Slashdot Mirror


Leopard Early Adopters Suffer For The Rest of Us

News.com tallies up the minor annoyances early adopters have experienced dealing with the newest version of OS X. From a change in folder design to install issues, and beyond to lack of support for Java 6, Mac users have had more to grumble about than usual in the last week. Just the same, the article notes, there have been no major problems and (compared to other OS launches) Leopard kicked off fairly well. "Let's give thanks to the early adopters, however masochistic they may be. You can do all the QA in the world before releasing an operating system, and it's not going to compare to what happens when the unwashed masses get their hands on the product. Microsoft's Windows Vista had years of developer releases, and was released to manufacturing several weeks before it went on sale to the general public. Still, compatibility problems cropped up because it's extremely difficult to anticipate what people are running, and in what combination. It's easier for Apple because it tightly controls its hardware and software, and because there are fewer potential combinations in the wild, but it's still a Herculean task."

3 of 461 comments (clear)

  1. Re:About as good as non free can be. by Erris · · Score: 1, Flamebait

    just because apt-get dist-ugprade works doesn't mean everything works well after that, especially if you have any customizations, or odd bits of hardware or applications.
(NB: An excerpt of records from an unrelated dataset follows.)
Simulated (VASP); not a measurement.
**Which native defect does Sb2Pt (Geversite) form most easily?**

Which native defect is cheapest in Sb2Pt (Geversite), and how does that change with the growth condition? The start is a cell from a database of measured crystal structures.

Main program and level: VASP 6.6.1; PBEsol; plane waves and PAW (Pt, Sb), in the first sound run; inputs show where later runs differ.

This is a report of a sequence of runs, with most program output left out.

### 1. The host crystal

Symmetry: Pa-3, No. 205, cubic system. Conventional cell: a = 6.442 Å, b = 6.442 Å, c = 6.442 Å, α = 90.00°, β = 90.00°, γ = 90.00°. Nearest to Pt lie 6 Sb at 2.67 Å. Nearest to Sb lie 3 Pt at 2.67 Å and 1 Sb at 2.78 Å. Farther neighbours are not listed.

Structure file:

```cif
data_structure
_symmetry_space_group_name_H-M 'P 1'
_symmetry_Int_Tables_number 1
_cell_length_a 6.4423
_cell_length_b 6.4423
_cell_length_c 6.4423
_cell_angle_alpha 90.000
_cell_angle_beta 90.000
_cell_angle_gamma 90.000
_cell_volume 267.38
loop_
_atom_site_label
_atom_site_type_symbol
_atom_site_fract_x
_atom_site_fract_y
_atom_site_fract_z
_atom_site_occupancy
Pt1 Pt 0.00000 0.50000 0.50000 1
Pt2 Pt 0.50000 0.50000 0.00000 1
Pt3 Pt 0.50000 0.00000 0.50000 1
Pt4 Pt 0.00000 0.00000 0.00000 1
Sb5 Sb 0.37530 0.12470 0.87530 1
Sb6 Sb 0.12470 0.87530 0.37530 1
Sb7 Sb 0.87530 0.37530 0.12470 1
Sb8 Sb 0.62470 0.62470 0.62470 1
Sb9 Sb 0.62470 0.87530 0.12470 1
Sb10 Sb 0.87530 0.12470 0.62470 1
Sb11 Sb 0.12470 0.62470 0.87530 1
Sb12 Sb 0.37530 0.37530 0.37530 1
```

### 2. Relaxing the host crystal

    If you can tell me exactly what you mean by "customizations", we might find the root of the problem. If by customizations, you mean things like non free software and by "odd" hardware you mean hardware with binary blobs, your experience is no different from mine.

    My Debian upgrades have been free of both major and minor annoyances. I've lost only one piece of hardware in the last five years to a Debian upgrade that was the result of free software improvement, dma reworks. I replaced it and it probably works again now. Other than that, transitions from Woody to Sarge and then Sarge to Etch have been flawless. Even where programs change, the user data is preserved without loss and is often usable in place. For an ordinary user, it just works. Source code and compiled executables are also transferable between upgrades and distributions. Things I compile on Debian work just fine with Fedora so that rsync is all I need to keep projects working in more than one place over years of development.

    --
    DMCA, Hollings, Palladium. What might have sounded like paranoia is now common sense.
  2. Re:Early Adoption by Mister+Whirly · · Score: 0, Flamebait

    "And just where is Microsoft today that Apple hasn't been first, in real OS terms?"

    On over 90% of desktops?

    --
    "But this one goes to 11!"
  3. Re:Early Adoption by mdwh2 · · Score: 0, Flamebait

    It's like me saying "my new car gets 1,000 miles on a gallon of gas, and yours only gets 25", and they you respond "Aha! you admitted it, yours still uses gas, just like mine, you can shut up now, it's no better"

    No, it's like claiming your car gets 1,000 miles per gallon, and it turning out it only gets 25, the same as my car. The point is that the claim being made has been proven wrong.